I have a confession to make -- my family is not having turkey this Thanksgiving. We’re having brisket. My sister and her husband are hosting the holiday at their house this year, and since neither one is a fan of eating turkey but both are big fans of barbecuing, they opted for brisket.
My husband was a little upset at the news, which is why we’ll be making our own, small turkey dinner on Saturday. How else are we supposed to have leftover turkey sandwiches? And turkey soup? And turkey casserole?
It’s not clear why turkey was chosen as the standout entrée from all the other options at those first Thanksgiving feasts. The Pilgrims probably ate plenty of lobster, fish, and deer, too. I suppose turkey became the favorite over the years because it has a mild flavor and a single large turkey can feed a group of people at a low price. Whatever the reason, the turkey has cemented its place as the centerpiece of most Thanksgiving feasts.

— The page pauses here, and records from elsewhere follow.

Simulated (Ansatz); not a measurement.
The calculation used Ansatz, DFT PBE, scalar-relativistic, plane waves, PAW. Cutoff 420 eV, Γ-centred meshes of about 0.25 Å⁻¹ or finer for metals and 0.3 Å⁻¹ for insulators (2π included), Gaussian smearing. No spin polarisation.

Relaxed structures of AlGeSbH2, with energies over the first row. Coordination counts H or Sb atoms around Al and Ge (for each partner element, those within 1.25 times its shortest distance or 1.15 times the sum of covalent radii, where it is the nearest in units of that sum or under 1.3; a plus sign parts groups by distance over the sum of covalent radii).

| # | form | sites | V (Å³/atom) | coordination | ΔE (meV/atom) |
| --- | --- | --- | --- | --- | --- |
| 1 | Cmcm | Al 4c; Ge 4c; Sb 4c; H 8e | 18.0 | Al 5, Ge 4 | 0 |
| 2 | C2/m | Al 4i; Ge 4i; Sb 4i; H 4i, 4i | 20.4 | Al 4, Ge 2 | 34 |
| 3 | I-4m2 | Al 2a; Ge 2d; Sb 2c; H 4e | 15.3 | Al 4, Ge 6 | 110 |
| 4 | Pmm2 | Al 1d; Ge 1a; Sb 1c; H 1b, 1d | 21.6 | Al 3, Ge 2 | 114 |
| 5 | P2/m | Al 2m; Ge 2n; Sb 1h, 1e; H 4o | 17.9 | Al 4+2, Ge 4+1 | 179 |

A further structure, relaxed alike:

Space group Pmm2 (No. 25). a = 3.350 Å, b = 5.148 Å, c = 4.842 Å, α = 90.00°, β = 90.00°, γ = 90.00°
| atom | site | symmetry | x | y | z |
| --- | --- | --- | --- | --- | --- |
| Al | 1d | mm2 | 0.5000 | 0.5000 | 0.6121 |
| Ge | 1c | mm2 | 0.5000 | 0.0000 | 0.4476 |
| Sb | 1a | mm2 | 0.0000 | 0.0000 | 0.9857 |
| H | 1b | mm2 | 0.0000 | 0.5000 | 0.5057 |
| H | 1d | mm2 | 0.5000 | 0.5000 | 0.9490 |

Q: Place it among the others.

In fact, Gerry Thomas, an executive at the Swanson food company, claims that the modern-day frozen dinner came about thanks to Thanksgiving turkeys. One year, sales fell far below expectations, and the company found itself with train cars full of frozen turkeys. While trying to salvage the situation and not lose money on unwanted birds, Thomas came up with the idea to slice up the turkeys and create frozen dinners, complete with side dishes. While this story has been disputed (the Swanson brothers claim they designed the first dinners) and there is evidence that other companies were already making frozen meals, Swanson was definitely one of the leaders in successfully moving frozen dinners into mainstream America. And we may be able to thank Tom the Turkey for that!
I hope everyone is having a wonderful Thanksgiving, with or without a turkey!